Friday, April 26, 2013

Q&A with writer Annie Barrows


Annie Barrows
Annie Barrows is the co-author, with her late aunt, Mary Ann Shaffer, of the bestselling novel The Guernsey Literary and Potato Peel Pie Society. She also is the author of the children's series Ivy and Bean, and The Magic Half, a novel for kids.

Q: You have written for adults and for children. Do you prefer one type of writing over the other, and if so, why?

A: I get this question a lot, and I always have a tough time answering it. Usually, I try to avoid the whole thing by saying that I like children readers better because they’re cuter. Which is true—the cuter part, I mean—but evasive. This time, I’ll attempt a real answer. Here’s what I like about writing for kids: you must know how it’s going to end when you begin. You have to keep the writing tight; you can’t be scampering down tangential paths or introducing subsidiary ideas that don’t pertain to the story. It’s a little like poetry, in that the form demands distillation and a very clear mind.

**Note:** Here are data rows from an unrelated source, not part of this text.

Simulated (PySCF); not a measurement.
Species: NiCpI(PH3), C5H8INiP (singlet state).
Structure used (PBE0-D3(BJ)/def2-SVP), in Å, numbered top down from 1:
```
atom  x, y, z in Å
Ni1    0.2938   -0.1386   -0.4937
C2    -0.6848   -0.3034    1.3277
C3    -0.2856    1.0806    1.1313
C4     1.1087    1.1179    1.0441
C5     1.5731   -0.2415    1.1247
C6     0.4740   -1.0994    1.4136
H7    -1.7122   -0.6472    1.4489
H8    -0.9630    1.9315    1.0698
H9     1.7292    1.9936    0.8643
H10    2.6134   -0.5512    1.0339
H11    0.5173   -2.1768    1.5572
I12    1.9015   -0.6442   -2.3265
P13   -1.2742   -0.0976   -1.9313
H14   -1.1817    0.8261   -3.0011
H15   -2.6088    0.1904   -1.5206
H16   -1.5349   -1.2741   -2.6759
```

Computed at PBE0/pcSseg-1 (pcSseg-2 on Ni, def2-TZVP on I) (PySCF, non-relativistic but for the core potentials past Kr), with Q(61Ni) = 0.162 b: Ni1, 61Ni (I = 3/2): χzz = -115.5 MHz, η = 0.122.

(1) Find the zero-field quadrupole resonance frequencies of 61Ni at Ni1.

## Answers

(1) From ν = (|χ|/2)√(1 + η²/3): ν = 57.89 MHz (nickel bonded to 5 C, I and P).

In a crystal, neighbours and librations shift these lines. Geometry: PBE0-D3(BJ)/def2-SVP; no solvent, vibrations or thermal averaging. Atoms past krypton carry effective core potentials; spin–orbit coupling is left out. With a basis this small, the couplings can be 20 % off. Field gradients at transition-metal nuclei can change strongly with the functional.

Here’s what I like about writing for grownups: you don’t have to know every single thing before you begin. Meandering is allowed. You can introduce ideas that don’t play out for a very long time. You can hint at things. You can imply things. There is kissing.
          
In other words, what I like about writing for kids is exactly the opposite of what I like about writing for grownups. I don’t exactly know what to make of that in terms of preference. I guess I’m glad I don’t have to choose between them.

Q: Did you expect The Guernsey Literary and Potato Peel Pie Society to be such a huge bestseller, and what about it do you think appealed to so many people? Would your aunt have been surprised at the reception the book has had?

A: Well, we had a hint that it was going to be popular when there was an auction for US publication rights. And we thought it boded well that foreign rights were sold to twelve publishers before the book was edited. And then when the booksellers who read the advance copies kept raving about it—that seemed positive. But nothing, nothing, could have prepared me for the tidal wave that occurred when the book was published.
          
Why do I think the book had such appeal? Because it’s exactly like Mary Ann.  I never in forty-five years encountered anyone who could resist Mary Ann’s storytelling.  She delighted, entertained, and enchanted everyone she ever met. Just like The Guernsey Literary and Potato Peel Pie Society.   

The one person who might not have seen it like this is Mary Ann herself. I think she’d have been shocked at the uproar. She was, actually, a rather shy person, and she lived a pretty quiet life, so I doubt she would have enjoyed touring and being interviewed. But she would have loved hearing from all the readers who adored the book, and I like to think she’s been reading those letters and emails over my shoulder for the past five years.       

Q: You write on your website that you're a big fan of Edward Eager, who wrote Half Magic and other classics, and that the title of your children's book The Magic Half is partly inspired by Eager. What about his books do you particularly like?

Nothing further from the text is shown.